Thanks Jon! I really messed up on the calmag early on, but it's in every watering now. 3 are getting close. A week maybe, but probably 2.
 
Phototown Update
Grow/Veg Day 17
Beginning of Week 2 of Nutrients


17 days in and so far so good. No deficiencies, no over-anything, no light issues, no environmental issues, no Ph issues, no nutrient-related issues. Damn, there's a lot of issues to keep track of. Lol.
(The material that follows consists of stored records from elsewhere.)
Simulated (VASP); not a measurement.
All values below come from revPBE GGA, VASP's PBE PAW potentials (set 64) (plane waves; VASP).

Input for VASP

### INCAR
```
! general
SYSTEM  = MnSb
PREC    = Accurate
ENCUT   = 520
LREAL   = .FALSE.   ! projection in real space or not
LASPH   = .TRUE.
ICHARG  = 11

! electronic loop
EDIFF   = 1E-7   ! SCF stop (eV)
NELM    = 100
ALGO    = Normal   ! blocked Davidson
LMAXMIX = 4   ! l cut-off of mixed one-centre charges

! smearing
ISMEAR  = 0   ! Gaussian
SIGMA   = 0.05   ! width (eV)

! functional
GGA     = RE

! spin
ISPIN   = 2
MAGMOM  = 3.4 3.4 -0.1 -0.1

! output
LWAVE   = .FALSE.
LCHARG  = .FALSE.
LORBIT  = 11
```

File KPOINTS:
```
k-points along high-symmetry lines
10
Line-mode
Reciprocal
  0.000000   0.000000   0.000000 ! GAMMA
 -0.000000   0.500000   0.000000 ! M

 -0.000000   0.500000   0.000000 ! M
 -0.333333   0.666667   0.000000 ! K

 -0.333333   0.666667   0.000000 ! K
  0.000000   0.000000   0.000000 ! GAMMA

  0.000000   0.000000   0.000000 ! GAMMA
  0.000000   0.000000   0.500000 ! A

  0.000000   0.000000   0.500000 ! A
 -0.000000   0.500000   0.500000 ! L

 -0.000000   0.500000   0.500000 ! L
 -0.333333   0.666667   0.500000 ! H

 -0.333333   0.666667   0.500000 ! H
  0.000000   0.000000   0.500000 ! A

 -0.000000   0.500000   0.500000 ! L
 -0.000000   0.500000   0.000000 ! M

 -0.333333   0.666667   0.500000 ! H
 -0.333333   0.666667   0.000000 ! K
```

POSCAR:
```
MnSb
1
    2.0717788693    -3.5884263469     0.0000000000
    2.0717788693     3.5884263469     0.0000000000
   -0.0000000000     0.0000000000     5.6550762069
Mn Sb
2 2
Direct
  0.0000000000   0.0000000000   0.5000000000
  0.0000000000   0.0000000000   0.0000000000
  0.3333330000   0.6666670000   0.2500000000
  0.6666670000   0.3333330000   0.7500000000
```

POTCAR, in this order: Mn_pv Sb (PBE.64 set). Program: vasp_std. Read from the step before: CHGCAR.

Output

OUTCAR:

Today was the beginning of week 2 of nutrients, here's their deal on nutes for the week:

Ghost Train Haze - Fox Farms feeding schedule week 2 at recommended dosage
Slurricane - FF feeding schedule week 2 at recommended dosage (we are going to use the FF feeding schedule to make sure she is adequately nuted until she fills out the one and gets transplanted to the Sohum in the five, at which point we will discontinue nutrients)
Hulkberry - FF feeding schedule week 2 at recommended dosage
Chunkadelic Auto - Canna nutrients feeding schedule for autos week 2 at recommended dosage

Here's their deal on environmental conditions, watering schedule, and Ph:

Ave. Temperature: Day 76-80/Night 68-72
Ave. Humidity Range: 45-60% depending on outside conditions
Ph: I now am measuring Ph with each watering for each plant for the entirety of the grow. Like one should, and like I never have religiously on my previous grows. I have Ph Up and Down now, and they are exceedingly easy to use. Today was the first Ph'ed day, as it was the first day nutes got mixed with tap water instead of bottled water. My tap water is Ph'ed around 7-7.1, a bit high. With the 2nd week FF nute mix, the Ph after mixing was around 6.5, which is exactly where I want it. With the Canna nutes, as they tell you, it may be necessary to Ph correct your feed, and indeed it is with my tap water. When I tested the mix it was almost 7.6. WAY too high. Three small drops of Ph Down brought it down to around 6.5-6.6, which is what I went with. Our Ph target for the grow is 6.5.
Light/Par: They are obviously on 18/6 and the girls are at 560 par at the top of the little plants. The idea is to let them grow up into more par and move the light as little as possible. Unless they start to beg, in which case we can always lower it. But so far the nodal development and lack of stretch is making me happy and apparently them as well. Only the Chunkadelic begs for more light at this level, which is maybe not surprising considering autos generally speaking seem to be light whores.
Watering: We are real close to watering completely normally and to runoff, and to checking pot weight each watering. No longer are we watering with a sprayer. It's doubtful they will need watered every day this week. But likely four or five times. So the watering schedule for the week is as follows, with any pauses necessary on clean watering days....
M - Nutes
T - Clean water with mono-silicic acid application
W - Clean water
TH - Clean water
F - Nutes
S - Clean water
SU - Clean water
Intangibles: When it gets to be more than 95 degrees outside there's nothing I can do to keep the temperature below 78-80. It takes the 8000 btu AC unit on full cool and full fan and set to it's lowest setting, 62 degrees, to maintain 78-80 from around 3 pm to 6 pm on days when it gets that hot. That's only happened a few times. It's not a big deal, but just letting y'all know how the outside affects the ambient temperature inside the tent at it's worst. Very dealable, no problem, especially in veg. I may add a second smaller unit for budding depending on the weather, when I'll need it to be cooler and I will likely never want the buds to see 80 degrees. Also - mixing Canna nutes is no more or less difficult than mixing Fox Farms nutes. Ie, both are pretty damn easy. I really like that the Canna mixtures so far are almost clear. The Slurricane is getting big as fast as the Chunkadelic. Those two lead the pack in size so far. Obviously the Hulkberry is smaller cuz she's about four days behind. The first three out are working hard on their third node, Hulkberry on her second.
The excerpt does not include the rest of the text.